Skip to content

lag() and lm()

2 messages · Ahmad, Brian Ripley

#
Hi,
I am using R interactively for estimation and even data manipulation. I want
to use lag() function within lm() function in a way looks like:

mymodel<- lm(y~x+I(lag(y,-1)-1, data=anydata)

What I get is always perfect fit; (that is, coefficient=1) which is not
true.

If the model looks like
mymodel<- lm(y~z+x+I(lag(x,-1)-1, data=anydata)

summary returns only one coefficient for x and I(lag(x,-1))

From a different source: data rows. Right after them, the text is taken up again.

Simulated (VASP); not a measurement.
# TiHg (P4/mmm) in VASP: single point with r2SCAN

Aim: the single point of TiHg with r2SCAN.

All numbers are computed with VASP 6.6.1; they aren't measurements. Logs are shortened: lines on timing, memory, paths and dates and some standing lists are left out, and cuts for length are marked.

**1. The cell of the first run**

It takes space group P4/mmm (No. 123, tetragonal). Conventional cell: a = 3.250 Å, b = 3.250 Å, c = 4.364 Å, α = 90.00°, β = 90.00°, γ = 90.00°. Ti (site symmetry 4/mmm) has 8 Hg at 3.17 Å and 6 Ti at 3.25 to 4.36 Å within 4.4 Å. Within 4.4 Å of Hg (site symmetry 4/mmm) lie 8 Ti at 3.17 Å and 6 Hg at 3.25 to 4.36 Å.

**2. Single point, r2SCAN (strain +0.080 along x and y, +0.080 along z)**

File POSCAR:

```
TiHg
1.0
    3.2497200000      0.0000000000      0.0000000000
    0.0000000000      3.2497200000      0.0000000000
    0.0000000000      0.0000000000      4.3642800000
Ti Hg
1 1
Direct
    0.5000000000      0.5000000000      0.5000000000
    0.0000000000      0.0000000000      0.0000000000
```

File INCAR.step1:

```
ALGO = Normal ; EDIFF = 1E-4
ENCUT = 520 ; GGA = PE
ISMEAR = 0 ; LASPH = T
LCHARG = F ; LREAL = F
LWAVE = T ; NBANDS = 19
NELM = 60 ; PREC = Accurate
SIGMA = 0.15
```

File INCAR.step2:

Is there any way to do both of these models without going through long
process of transforming of x and y and making ts.intersect before running
lm() function.

Thank you,
Ahmad Abu Hammour



-.-.-.-.-.-.-.-.-.-.-.-.-.-.-.-.-.-.-.-.-.-.-.-.-.-.-.-.-.-.-.-.-.-.-.-.-.-.-.-
r-help mailing list -- Read http://www.ci.tuwien.ac.at/~hornik/R/R-FAQ.html
Send "info", "help", or "[un]subscribe"
(in the "body", not the subject !)  To: r-help-request at stat.math.ethz.ch
_._._._._._._._._._._._._._._._._._._._._._._._._._._._._._._._._._._._._._._._
#
On Wed, 20 Sep 2000, Abu Hammour wrote:

            
But it *is* true: the model is not what you meant I suspect.  The problem
is that lag(y, -1) is a time series with an altered time base, and as a
regressor it is unchanged from y. If you really mean this as a model, you
have random regressors and least squares is inappropriate. Use arima0 to
fit it.
^)
Actually, if drops the third term as completely aliased with the
second.  You need x to be a time series to have any hope here.

anydata <- data.frame(x = ts(rnorm(100)), y = rnorm(100), z = rnorm(100))
mymodel<- lm(y ~ z + cbind(x, lag(x,-1))[-101,] - 1, data=anydata)

might do what you want.
See above.  It's a short process, but you do need to apply time-series
functions to time series.

Perhaps simpler is to shift the series manually:

mymodel<- lm(y ~ z + x + c(NA, x[-100]) - 1, data=anydata)

or use embed if you want natural (positive) lags.